With just over a month remaining for the expiry of the tenure of two transitional justice mechanisms, the government is still undecided on extending their tenure, especially after conflict victims, adopting a charter, demanded restructuring of the mechanisms and formation of a high-level mechanism to oversee the transitional justice process.
The government has to amend the Enforced Disappearances Enquiry, Truth and Reconciliation Commission Act 2014 to extend the tenure or to restructure these two mechanisms —Truth and Reconciliation Commission and Commission of Investigation of Enforced Disappeared Persons.
The government had come up with a draft act in June last year and even sought feedback from the stakeholders concerned; however, the act amendment process got stuck after the Minister of Law, Justice and Parliamentary Affairs Bhanu Bhakta Dhakal publicly disowned the draft at an event.
Further delaying the process was the victims’ demand for restructuring the commissions and formation of a high-level mechanism with representations from victims and all other stakeholders concerned.
This also sharply divided the victims and rights activists, with a section advocating formation of a high-level mechanism, and the other labelling the move a ploy to protect perpetrators of conflict-era rights violation.
The government has been maintaining that amendment will be done on the basis of six factors — the Comprehensive Peace Accord; Nepal’s national and international obligations related to human rights; fundamental principles of transitional justice; decisions and orders of the Supreme Court; sentiments of conflict victims; and Nepal’s legal and political processes.
However, the most contentious issue, among others, in the act amendment process has been whether to extend the tenure of the commissions or to restructure them. The government is of the view that the act should be unanimously passed through the Parliament on the basis of consensus.
Minister Dhakal has held a series of meetings with Nepali Congress leader Ramesh Lekhak and Nepal Communist Party leader Barsha Man Pun to reach political consensus on the issue. However, a conclusion is yet to be drawn.
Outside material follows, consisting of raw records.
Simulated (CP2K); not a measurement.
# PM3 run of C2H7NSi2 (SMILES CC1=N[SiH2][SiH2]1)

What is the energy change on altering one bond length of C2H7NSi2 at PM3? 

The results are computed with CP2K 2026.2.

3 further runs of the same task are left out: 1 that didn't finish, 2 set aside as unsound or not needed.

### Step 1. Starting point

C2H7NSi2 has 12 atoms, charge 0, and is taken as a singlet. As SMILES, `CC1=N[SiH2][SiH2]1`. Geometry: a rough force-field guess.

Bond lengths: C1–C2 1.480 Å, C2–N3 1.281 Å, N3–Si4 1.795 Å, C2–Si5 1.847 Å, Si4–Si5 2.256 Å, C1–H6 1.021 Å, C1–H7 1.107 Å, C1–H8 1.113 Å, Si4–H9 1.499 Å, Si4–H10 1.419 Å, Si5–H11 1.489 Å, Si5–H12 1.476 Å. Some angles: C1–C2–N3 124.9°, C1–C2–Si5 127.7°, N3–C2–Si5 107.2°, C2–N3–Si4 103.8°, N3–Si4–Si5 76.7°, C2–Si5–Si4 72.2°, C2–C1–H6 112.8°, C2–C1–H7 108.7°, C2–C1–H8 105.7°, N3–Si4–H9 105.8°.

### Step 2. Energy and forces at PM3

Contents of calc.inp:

Dhakal said they were doing necessary homework to ensure that the new act was acceptable to all stakeholders, especially the victims. “We are aware that we have just a month to amend the act and are doing internal homework,” Dhakal told The Himalayan Times. “For now, the act is in place and the commissions are functional.”
Suman Adhikari, former chairman of Conflict Victims Common Platform that demanded restructuring of the commissions, also said that after presenting their views to the government they were waiting for the government to act. “We do not know why the government is sitting quiet,” he said. “The government should be responsible.”
Ram Kumar Bhandari, who is leading the dissident group of conflict victims, said the government should not waste time and amend the act, strengthening the existing mechanisms to enable to complete their work.
The TRC and the CIEDP, which were formed in February 2015 to investigate conflict-era rights violations, have so far failed to completely investigate even a single case. And one of the major reasons for this failure is the lack of necessary legislation, besides human and financial resources crunch and their internal weaknesses. The two commissions have said they can function well only if they are ensured act amendment, adequate budget and human resources.